Tuesday, September 22, 2015

What's in a Name?

A while back, when Gossips recalled the visit to Hudson of Beatrix, the Crown Princess of the Netherlands, in 1959, we learned for whom John L. Edwards Primary School was named. It was Dr. John L. Edwards, whose house at the corner of Prospect and Rossman avenues was the site of the reception for Beatrix which preceded what was probably the biggest parade in Hudson's history. It's still unclear, however, precisely why, a few years later, a school was named for the good doctor.
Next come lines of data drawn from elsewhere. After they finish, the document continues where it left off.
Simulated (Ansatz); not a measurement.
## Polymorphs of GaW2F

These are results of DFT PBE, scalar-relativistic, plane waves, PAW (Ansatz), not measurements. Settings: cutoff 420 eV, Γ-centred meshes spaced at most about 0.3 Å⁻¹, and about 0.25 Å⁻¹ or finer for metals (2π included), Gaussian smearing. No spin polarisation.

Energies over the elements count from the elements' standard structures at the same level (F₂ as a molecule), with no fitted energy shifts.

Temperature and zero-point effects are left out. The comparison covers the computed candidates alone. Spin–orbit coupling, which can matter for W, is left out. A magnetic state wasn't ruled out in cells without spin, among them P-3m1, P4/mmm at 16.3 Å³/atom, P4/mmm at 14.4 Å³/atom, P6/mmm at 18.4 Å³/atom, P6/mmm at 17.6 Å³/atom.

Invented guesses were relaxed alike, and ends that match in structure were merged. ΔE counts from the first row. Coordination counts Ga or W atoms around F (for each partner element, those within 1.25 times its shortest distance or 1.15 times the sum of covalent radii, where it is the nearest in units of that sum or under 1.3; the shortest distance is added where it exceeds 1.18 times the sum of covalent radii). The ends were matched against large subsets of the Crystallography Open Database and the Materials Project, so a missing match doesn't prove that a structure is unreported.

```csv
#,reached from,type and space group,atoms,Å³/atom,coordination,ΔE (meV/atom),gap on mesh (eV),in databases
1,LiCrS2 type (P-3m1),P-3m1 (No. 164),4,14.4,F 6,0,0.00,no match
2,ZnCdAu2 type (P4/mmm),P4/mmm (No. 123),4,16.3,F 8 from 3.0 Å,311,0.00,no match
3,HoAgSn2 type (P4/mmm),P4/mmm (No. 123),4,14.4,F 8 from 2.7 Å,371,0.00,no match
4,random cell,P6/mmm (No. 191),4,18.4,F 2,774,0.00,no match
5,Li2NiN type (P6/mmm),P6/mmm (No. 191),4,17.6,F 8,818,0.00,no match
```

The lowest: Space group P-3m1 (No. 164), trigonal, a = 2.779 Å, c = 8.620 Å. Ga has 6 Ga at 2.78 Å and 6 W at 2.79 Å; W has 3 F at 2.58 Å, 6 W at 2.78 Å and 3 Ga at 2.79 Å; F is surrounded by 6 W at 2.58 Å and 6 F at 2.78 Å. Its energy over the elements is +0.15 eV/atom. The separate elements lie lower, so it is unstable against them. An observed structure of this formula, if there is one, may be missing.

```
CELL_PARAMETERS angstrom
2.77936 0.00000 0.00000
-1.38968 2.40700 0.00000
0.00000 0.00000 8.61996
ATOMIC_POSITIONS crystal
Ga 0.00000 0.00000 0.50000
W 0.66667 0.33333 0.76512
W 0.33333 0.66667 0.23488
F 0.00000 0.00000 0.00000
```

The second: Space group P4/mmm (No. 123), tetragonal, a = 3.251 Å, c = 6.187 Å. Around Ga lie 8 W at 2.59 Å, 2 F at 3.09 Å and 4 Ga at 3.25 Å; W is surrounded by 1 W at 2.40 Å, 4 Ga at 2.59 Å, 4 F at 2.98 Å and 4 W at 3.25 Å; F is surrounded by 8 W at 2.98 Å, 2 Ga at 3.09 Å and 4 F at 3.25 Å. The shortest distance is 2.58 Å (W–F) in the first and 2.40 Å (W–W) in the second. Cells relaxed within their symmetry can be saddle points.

Recently, Rachel Spath Kappel shared a document found among her grandmother's papers. It's an invitation to attend the graduation exercises, on January 23, 1924, for the "Continuation School" of Hudson Public Schools.

A little research into the history of state education in New York revealed that the Wilmot Law of 1913 required young people between the ages of 14 and 16 who had quit school to go to work to attend part-time continuation schools. In the 1920s and 1930s, all the "big cities" in the state had such programs, and apparently Hudson did, too. 

What's interesting about this document, for those seeking to understand why schools bear the names they do, is the appearance of the name Montgomery C. Smith, then the superintendent of the Hudson Public Schools. It's not known (not by Gossips anyway) if Smith was still the superintendent in 1937 when the school that now bears his name was built, but we do know that when the school was first built it was not called Montgomery C. Smith Intermediate School. It was called Chancellor Livingston High School.

Now all that remains is to discover who Charles Williams was.